Celtic 3-3 Manchester City
Champions League draw for Celtic against Manchester City
Pep Guardiola arrived in Glasgow with many onlookers expecting a comfortable night for his unstoppable Citizens. After sharing six goals, other managers may take note.
Given that Celtic came into this game off the back of a 7-0 humbling at the hands of Barcelona and Manchester City have a 100% record over the first ten games of the Pep Guardiola era, you’d have been forgiven if you expected this to be a stroll in the park for the Citizens. But this is no ordinary park, this is Celtic Park.
The Parkhead factor
As has happened on Champions League nights in Glasgow over the years, the home team came out of the blocks at a pace that the more experienced and technically gifted visitors couldn't cope with. Brendan Rodgers’ Celtic took an early and deserved lead through recent Old Firm hatrick hero Moussa Dembele although he didn’t know much about it as it hit off his chest from close range when he appeared to be in an offside position. To be fair to the officials it took several replays to see that it was offside so easy to see why it was given. The Scottish Champions and league leaders nearly doubled their lead when Claudio Bravo denied Kolo Toure as City rocked in the early stages.
No Premier League awe
The English Premier League leaders found their feet and after a short period of pressure equalised through Fernandinho who showed great composure to finish after gathering a scuffed Kolorov shot fell in his path. Many would have expected City to capitalise on this but Celtic showed no sign that they were going to be collapsing under City pressure and after the increasingly influential Australian Tom Rogic broke through the middle of the park a wonderful run by Dembele drew in the City defenders leaving the left channel free with a galloping Kieran Tierney charging into the box. Rogic found him and his cross-cum-shot was deflected past Bravo by the despairing tackle of Rahim Sterling.
Sterling was clearly distraught about his own goal but didn’t let his faux pas get him down. Constantly showing for the ball and comfortably taking on and beating the young Tierney you could sense he was trying to make up for his error. After a Dembele pass left Tic skipper Scott Brown under pressure, he conceded possession to World Cup winning Spaniard David Silva who slid a delightful pass through the middle to Sterling who drew the challenge of the defender and Celtic ‘keeper Craig Gordon before sitting them both down and sliding the ball home.
No let up as Celtic light up
The rest of the first half was still played at breakneck speed but the nets didn’t bulge again until 72 seconds into the second when that man Dembele lit up the night again. Good work from Tierney on the left saw the ball crossed into the penalty area where Dembele controlled the ball and the hooked it over his head into the bottom corner leaving Bravo rooted to the spot. Just as Celtic were probably looking to consolidate their lead and slow the tempo of the game City stuck back through Nolito who tapped in after Gordon parried a Kun Aguero strike.
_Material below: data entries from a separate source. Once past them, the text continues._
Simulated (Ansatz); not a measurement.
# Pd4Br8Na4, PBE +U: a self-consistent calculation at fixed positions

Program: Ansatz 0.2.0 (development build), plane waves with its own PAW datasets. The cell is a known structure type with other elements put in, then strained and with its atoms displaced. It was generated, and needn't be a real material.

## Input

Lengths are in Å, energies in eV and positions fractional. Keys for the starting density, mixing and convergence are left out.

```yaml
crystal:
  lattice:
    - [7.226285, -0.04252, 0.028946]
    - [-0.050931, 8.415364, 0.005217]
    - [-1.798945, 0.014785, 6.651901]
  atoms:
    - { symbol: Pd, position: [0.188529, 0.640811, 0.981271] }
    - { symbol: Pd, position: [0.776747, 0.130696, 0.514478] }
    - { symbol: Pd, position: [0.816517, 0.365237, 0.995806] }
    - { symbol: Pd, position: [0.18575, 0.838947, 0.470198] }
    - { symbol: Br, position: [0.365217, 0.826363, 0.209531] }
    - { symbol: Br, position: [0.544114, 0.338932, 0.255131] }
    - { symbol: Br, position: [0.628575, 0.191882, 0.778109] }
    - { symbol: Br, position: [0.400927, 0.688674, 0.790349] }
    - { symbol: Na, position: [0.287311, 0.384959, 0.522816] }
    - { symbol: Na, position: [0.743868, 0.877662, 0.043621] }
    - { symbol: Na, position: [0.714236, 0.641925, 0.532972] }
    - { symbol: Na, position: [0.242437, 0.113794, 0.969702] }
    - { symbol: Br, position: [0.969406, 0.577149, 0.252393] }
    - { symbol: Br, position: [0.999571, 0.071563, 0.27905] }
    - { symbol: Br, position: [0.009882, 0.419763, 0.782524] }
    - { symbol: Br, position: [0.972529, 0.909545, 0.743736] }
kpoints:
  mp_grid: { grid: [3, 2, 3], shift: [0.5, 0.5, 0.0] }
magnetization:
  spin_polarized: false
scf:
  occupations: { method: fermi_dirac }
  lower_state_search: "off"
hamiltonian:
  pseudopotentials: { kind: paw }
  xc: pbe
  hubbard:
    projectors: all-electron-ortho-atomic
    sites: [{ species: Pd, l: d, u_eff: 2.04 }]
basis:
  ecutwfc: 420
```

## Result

After an hour the pace of the game appeared to drop but whether that was due to substitutions changing the shape of the teams a little or just that the frenetic pace could never last the full ninety minutes is up for debate. Fernandinho stung the palms of Gordon in the 82nd minute and the Scotland No 1 excelled himself again in the 90th minute with a wonderful one handed block from a deflected Ilkay Gundogan strike but that was the closest either team got to a winner.
Daring to dream
Celtic will be delighted to have got a point on the board in the Champions League and to have halted the Pep juggernaut. English Premier League managers could do worse than watch this game and try to emulate the Celtic performance. It showed what can be achieved if teams dare to dream against City.